The theme for this year’s Cosmo Davenport-Hines poetry prize was ‘Reconciliation’; a prompt which promised to be both relevant and timely. Nevertheless, among the 96 entries there were – perhaps surprisingly – few on the subject of politics. Or perhaps it is not so surprising that lyric writing should focus on the preoccupations of the self?

Most entries interpreted reconciliation in the light of personal relationships, whether with significant others, siblings, or parents. Other interpretations were more abstract: politics (yes, occasionally), but also the attempt to reconcile different parts of the personality; different cultures with their conflicting claims on the self; or present realities with the imperatives of memory.

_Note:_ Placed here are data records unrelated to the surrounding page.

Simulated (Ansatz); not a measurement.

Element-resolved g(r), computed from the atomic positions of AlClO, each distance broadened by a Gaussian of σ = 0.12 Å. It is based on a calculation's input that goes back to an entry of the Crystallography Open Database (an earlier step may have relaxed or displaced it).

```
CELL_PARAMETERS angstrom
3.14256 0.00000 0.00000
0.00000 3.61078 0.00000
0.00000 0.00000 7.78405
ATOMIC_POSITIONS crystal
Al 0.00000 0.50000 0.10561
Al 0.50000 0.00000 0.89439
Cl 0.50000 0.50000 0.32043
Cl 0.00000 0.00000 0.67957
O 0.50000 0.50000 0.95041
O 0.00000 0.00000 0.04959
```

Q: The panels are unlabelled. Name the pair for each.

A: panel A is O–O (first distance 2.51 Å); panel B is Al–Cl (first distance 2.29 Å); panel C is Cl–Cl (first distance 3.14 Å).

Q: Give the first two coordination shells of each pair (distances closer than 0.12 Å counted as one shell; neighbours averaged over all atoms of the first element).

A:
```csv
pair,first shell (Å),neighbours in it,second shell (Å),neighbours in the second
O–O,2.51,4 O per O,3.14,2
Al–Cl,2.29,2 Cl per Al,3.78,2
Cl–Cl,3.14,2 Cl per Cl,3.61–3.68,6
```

My fellow judges and I had our own small work of reconciliation to carry out, of course: deciding which among these competing and widely differing voices would eventually emerge victorious. Thankfully – and I know judges of literary prizes almost always say this, but this time it happens to be true— a harmonious consensus was achieved with minimum discussion. Many of the poems on our personal shortlists overlapped, and the standout contenders declared themselves at an early stage in the judging. As in past years, we had the luxury of awarding not just a First Prize, but also a Second, Third, and three further Commendations, which kept all of us happy.

If the successful poems have anything in common, it is the qualities shared by all good poetry: an eye at an unexpected angle to reality; a strong sense of line; a way with metaphor; a convincing and consistent tone carrying through the poem from beginning to end; and most importantly, that quickening in language that is unmistakeable.